The Trace was heavily traveled by boatmen, or “Kaintucks,” who had floated goods downriver to Natchez or New Orleans markets. Unable to navigate their flatboats back upriver, the boatmen often sold their vessels for lumber and made the return journey on foot or horseback along the Trace. Carrying their hard-earned profits, the travelers became prime targets for robbery.

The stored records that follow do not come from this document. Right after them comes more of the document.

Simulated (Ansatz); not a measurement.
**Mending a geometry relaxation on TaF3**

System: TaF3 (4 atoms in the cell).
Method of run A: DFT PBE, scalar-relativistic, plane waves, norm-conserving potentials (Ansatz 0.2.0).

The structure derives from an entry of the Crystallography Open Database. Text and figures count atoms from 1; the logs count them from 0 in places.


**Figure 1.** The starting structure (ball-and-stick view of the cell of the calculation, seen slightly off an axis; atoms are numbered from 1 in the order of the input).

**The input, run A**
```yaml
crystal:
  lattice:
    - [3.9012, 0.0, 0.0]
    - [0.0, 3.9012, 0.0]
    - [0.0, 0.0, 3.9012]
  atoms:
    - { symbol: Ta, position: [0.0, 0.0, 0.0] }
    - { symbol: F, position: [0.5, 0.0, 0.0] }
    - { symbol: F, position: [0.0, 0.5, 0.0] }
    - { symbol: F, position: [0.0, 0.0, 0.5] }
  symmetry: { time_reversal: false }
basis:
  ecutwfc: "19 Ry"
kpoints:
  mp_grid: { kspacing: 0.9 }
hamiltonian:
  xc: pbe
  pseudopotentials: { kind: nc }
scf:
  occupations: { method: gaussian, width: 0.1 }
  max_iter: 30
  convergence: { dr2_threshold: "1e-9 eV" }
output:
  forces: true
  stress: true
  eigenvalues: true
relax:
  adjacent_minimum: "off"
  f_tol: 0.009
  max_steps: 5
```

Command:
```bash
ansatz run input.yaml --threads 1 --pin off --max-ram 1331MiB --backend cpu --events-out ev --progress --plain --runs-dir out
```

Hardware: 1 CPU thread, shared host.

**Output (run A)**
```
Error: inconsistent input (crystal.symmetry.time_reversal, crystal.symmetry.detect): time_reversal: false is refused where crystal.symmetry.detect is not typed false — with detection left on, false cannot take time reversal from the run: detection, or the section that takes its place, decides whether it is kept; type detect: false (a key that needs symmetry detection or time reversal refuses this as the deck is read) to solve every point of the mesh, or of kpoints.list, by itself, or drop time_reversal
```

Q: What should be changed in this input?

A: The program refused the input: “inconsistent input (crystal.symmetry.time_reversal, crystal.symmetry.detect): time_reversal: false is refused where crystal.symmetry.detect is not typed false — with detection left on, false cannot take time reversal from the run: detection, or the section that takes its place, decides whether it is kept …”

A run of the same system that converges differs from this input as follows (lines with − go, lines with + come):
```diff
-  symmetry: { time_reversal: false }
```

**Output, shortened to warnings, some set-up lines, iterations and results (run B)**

While many of Mason’s activities on the Natchez Trace remain undocumented, several high-profile incidents were attributed to his gang. One of their first significant robberies on the Trace was of Kentucky boatmen at Gum Springs (South of Nashville, Tennessee).[24] Caught by surprise, the boatmen fled in panic, leaving all their belongings behind, which Mason’s gang seized. The frightened and poorly-clothed boatmen decided to pursue the robbers. Armed with sticks and knives, they tracked Mason’s gang but were eventually ambushed. Mason’s men, hiding behind trees, threatened to kill the pursuers, causing them to panic again. The pursuit ended with the biggest of the Kentuckians, who had retrieved his hidden gold coins, leading the retreat.[25]

Mason recognized the Trace’s potential for lucrative land piracy. Its remote nature and lack of organized law enforcement made it ideal for ambushes. The route’s popularity ensured a steady flow of victims, from traders to settlers moving westward. His gang operated in small, mobile groups that could quickly set up ambushes along narrow stretches of the Trace.[26] They often used deception to lure travelers into traps, posing as fellow travelers or offering aid to those in apparent distress. Victims were frequently robbed of their cash and goods and, in some cases, murdered to eliminate witnesses. The brutality of these attacks contributed to Mason’s fearsome reputation.

Another account suggested Mason’s gang attacked a flatboat. On the Mississippi River at the Chaquetas Cross-Road, a flatboat was pillaged. The boat’s owner, Aurely, had seen men near a camp by the River of the Arcs selling guns to a relative and gang member of Mason’s. Aurely’s boat was robbed the next day by three members of Mason’s gang.[27] But Mason’s downfall was triggered by the attacks on a fellow war veteran.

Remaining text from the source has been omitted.